The Chairperson of the Electoral Commission, Charlotte Osei, has said she does not regret accepting to Chair Ghana’s Electoral Commission, as the first woman, despite courting disquiet among Ghanaians for some of her decisions.
“I don't regret it, it's not an easy job and it wasn't meant to be an easy job,” she told BBC's Akwasi Sarpong in a Facebook interview on Thursday.
Charlotte Osei, who chairs the seven-member commission, has come under intense pressure for taking some decisions since her appointment in June 2015.
Her decision to re-brand the commission, which included the introduction of a new logo, was widely criticized, but she was adamant and defended the action.
In 2015, some groups including the Let My Vote Count Alliance, hit the streets to demand a new voter's register, claiming the electoral roll was not credible.
But a committee set up by the Commission to deliberate on the proposals, shot down the calls.
Parties in court over disqualification
Currently, several political parties have dragged the commission to court for disqualifying their flagbearers from this year's presidential race on December 7.

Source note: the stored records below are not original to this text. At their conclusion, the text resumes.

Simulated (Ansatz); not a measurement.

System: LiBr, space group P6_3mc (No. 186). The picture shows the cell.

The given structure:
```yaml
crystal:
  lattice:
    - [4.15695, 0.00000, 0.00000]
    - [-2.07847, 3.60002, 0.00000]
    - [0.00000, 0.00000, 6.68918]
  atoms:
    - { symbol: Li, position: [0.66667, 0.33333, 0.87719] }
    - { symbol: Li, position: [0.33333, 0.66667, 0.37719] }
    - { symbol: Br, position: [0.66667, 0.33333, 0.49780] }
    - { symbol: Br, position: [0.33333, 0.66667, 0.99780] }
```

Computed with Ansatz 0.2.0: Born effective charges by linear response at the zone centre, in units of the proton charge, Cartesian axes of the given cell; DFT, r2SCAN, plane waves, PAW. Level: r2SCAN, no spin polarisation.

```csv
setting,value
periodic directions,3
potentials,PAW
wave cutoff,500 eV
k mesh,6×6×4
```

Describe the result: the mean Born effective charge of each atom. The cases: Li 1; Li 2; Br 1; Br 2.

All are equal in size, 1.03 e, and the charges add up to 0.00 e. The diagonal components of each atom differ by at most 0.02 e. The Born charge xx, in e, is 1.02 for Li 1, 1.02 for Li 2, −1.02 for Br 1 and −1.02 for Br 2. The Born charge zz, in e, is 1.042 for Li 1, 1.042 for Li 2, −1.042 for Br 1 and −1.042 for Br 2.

As many as 12 presidential aspirants were disqualified for committing errors in the filling of their forms, an incident many have described as unprecedented.
When asked by Akwasi Sarpong why she has been singled out for the bashing, Charlotte Osei explained that, such persons mounting pressure on her fail to understand that the decisions are not only from her but her other commissioners.
“People don't understand that it is a commission with seven people,” she said, adding that such challenges are peculiar to electoral commissions globally.
She also used the opportunity to explain to the world how ready the commission is, to hold a transparent and credible election on December 7, 2016.
EC on a mission to rig elections
Former Attorney General, Mr. Martin Amidu, has described the EC’s decision to disqualify flagbearer of the Progressive People’s Party (PPP), Dr. Papa Kwesi Nduom and 12 other presidential candidates as a deliberate attempt to rig the election in favour of the governing National Democratic Congress (NDC).
Martin Amidu in a statement argued that “there can be no free, transparent and fair elections when any of the disqualified aspiring candidates and any political party sponsoring them have their names added to the ballot more than three weeks belatedly, because the Commissioner's preferred and approved candidates would have had an unequal advantage over them in the contest for the Presidency.”